The present invention relates to an antenna, more particularly to an internal antenna providing impedance matching for a wide band.
Recently there has been a demand for the ability to receive mobile communication services of different frequency bands through one mobile communication terminal, even as mobile communication terminals become smaller and lighter. There is a demand for terminals that are able to use signals of multiple bands simultaneously as necessary, for mobile communication services using a variety of frequency bands such as, for example, the CDMA service of the 824-894 MHz band and the PCS service of the 1750-1870 MHz, which have been commercialized in Korea, the CDMA service of the 832-925 MHz band, which has been commercialized in Japan, the PCS service of the 1850-1990 MHz band, which has been commercialized in the U.S., the GSM service of the 880-960 MHz band, which has been commercialized in Europe and China, and the DCS service of the 1710-1880 MHz band, which has been commercialized in parts of Europe; for accommodating such multiple bands there is a demand for an antenna having wide band characteristics.
Besides these, there is also a demand for composite terminals that are able to use services such as Bluetooth, ZigBee, wireless LAN, GPS, etc. In such a terminal for using services of multiple bands, a multiple band antenna should be used that is able to operate in two or more bands. For an antenna of a generally used mobile communication terminal, a helical antenna and a planar inverted-F antenna (PIFA) are mainly used.
Here, a helical antenna is an external antenna affixed to the top end of a terminal, and is used together with a monopole antenna. A helical and monopole antenna in combined usage is such that if the antenna is extended out of the body of the terminal, it acts as a monopole antenna, and if it is retracted, it acts as a λ/4 helical antenna. Such an antenna has the advantage of high profits, but due to its non-directivity, the SAR (specific absorption rate)—the standard for the level of harmfulness of electromagnetic waves to the human body—is not good. Also, as a helical antenna is constructed as protruding out of a terminal, it is not easy to provide an esthetic appearance and an external design suitable to portability of the terminal, and no study has been done on an internal structure with regards to this.
An inverted-F antenna is an antenna designed with a low profile structure for the purpose of overcoming such disadvantages. An inverted-F antenna has a directivity that improves its SAR by reducing the beams emitted towards the human body, left over from the beams going toward the ground, out of all the beams generated by the current left in the radiating part, while at the same time strengthening the beams left to go in the direction of the radiating part; and it may also be implemented as a low profile structure operating with a square micro-strip antenna, the length of the rectangular flat-board radiating part being reduced in half.
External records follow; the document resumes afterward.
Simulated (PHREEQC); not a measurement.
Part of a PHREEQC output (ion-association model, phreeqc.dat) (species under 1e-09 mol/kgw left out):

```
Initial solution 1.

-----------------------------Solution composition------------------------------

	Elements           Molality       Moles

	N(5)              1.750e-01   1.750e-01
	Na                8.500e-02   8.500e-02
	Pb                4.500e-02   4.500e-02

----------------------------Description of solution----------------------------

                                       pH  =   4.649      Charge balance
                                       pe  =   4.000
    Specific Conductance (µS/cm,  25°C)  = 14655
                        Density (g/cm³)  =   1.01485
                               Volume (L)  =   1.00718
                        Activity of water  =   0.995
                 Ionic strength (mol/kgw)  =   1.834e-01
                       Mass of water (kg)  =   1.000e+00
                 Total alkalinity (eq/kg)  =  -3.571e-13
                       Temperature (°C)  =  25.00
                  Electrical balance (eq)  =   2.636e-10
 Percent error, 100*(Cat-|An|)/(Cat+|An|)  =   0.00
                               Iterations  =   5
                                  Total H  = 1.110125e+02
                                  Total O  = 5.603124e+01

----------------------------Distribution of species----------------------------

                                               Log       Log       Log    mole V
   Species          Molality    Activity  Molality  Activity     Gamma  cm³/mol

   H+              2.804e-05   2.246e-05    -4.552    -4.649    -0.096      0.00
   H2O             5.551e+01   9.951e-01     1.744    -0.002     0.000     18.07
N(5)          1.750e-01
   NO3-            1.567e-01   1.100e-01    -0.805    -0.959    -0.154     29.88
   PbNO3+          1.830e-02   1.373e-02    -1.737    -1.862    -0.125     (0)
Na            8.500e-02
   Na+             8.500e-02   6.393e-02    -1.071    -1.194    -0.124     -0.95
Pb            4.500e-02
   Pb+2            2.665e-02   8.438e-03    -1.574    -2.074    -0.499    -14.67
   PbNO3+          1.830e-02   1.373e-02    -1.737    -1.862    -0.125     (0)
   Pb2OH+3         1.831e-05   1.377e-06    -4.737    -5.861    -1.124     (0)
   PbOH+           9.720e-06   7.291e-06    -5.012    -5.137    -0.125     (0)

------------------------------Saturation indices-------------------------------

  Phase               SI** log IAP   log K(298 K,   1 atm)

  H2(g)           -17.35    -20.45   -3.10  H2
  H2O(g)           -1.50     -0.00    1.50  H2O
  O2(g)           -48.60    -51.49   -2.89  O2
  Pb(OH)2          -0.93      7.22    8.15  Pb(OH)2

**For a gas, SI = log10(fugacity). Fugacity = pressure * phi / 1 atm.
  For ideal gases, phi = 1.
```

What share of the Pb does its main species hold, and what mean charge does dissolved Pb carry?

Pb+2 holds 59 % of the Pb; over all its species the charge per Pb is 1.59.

Since such an inverted-F antenna has radiating characteristics with a directivity that reduces the strength of beams going toward the human body and fortifies the strength of the beams going outward from the body, it has a superior electromagnetic specific absorption rate when compared with a helical antenna. However, an inverted-F antenna has the problem of having a narrow frequency band width.
The narrow frequency band width of an inverted-F antenna is due to point-matching, in which the matching with a radiator takes place at a specific point.
In order to overcome the problem related to a narrow band width due to point matching, an application was submitted for a Korean patent by the inventor, and this application presents a structure that overcomes the problem of a narrow band width of the existing inverted-F antenna by means of coupling matching and coupling feeding in a comparatively long interval.
However, there was the problem of the size of the antenna being large, as a separate impedance matching part for such coupling matching and coupling feeding occupied a comparatively large space.
To resolve the problem of the related art addressed above, an aspect of the invention provides an internal antenna for a wide band for the purpose of overcoming the narrow band problem of a planar inverted-F antenna.
Another objective of the present invention is to provide an internal antenna for a wide band that utilizes space more efficiently than an internal antenna for a wide band that uses coupling matching and coupling feeding.
Other objectives of the present invention can readily be derived by those skilled in the art from the embodiments below.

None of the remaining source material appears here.